The brainchild of serial entrepreneurs Jon Birdsong and David Cummings, the district encompasses 58 historic Atlanta buildings across 16 acres concentrated along Broad and Mitchell streets, southwest of the Five Points MARTA Station.

The duo began buying up the properties in the district — some derelict, some actively leased — in 2024 with a vision to revitalize the neighborhood with a mix of office, retail and restaurant investment.

With institutions like the Brewhouse Café, Bottlerocket Sushi and El Tesoro set to join Tyde Tate Kitchen, Spiller Park Coffee and the record store Crates along Mitchell Street’s Hotel Row, the district is primed for its closeup when the spotlight of the World Cup brings the world to Atlanta’s doorstep.

Brianna Jackson is the CEO of Heart of South Downtown, a nonprofit organization that helps businesses interested in the neighborhood connect with mentorship, funding and workforce talent, links residents with training and job opportunities, and oversees cultural programming in public spaces with the aim of fostering engagement and pride in the neighborhood.

She said the Georgia State mural gives students a platform while further connecting the neighborhood to the larger community surrounding it.

“There’s something powerful about students seeing their work live in the city. This mural is not just an artistic contribution, it’s a connection point between Georgia State University and the South Downtown community,” Jackson said. “As we prepare for the global spotlight of the World Cup, it’s these kinds of partnerships that define the energy and identity of the neighborhood. It’s also how we continue building a place that reflects the people who shape it.”

As Georgia State and South Downtown collaborate to bring a symbol of the Panther community’s creativity to the larger community, the group project that is the city of Atlanta, the mural itself can be seen as the collaborative result of hundreds of students’ creative efforts — their own group project.

“This mural mirrors the way that we, as students, are a smaller part of a greater whole,” said Sophia Sutton, a first-year student and studio art major who worked on the campus mural this spring. “Every GSU student is a part of what makes this campus fun, collaborative and supportive, and it just wouldn’t be that way without the students and staff that make it that way.”

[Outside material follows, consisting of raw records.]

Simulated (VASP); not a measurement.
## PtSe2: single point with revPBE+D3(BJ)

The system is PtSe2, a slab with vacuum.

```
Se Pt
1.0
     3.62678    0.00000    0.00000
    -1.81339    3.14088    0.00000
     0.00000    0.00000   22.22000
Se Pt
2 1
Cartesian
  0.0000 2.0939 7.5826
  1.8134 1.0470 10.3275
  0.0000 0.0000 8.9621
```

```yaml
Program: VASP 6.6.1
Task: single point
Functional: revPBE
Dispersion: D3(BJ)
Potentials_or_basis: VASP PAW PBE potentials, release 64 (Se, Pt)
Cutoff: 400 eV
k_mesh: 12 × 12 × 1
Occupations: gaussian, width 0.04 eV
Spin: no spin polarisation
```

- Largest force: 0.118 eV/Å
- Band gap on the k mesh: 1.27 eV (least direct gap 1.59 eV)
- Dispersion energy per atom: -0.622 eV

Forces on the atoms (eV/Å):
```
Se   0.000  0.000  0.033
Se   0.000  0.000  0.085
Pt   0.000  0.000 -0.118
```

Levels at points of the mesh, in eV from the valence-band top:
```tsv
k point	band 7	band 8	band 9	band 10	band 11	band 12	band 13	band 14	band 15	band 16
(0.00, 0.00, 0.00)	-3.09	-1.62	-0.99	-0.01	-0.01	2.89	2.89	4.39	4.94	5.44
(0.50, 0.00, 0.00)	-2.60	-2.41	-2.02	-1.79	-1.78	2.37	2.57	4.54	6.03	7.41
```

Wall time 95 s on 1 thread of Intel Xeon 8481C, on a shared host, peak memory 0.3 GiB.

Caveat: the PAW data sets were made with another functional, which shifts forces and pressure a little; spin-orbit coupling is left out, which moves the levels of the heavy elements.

Amber Toplisek (B.F.A. ’18), whose class installed the final piece of this semester’s campus mural one cool March afternoon, said while each student independently creates their motifs, combining them into a larger design is a full-class effort.

“They watch it grow and evolve into a larger thing,” she said. “They think a lot about relationships and how different pieces relate to others. The final design is everyone’s work.”

So, too, is the design of the community. It’s everyone’s work.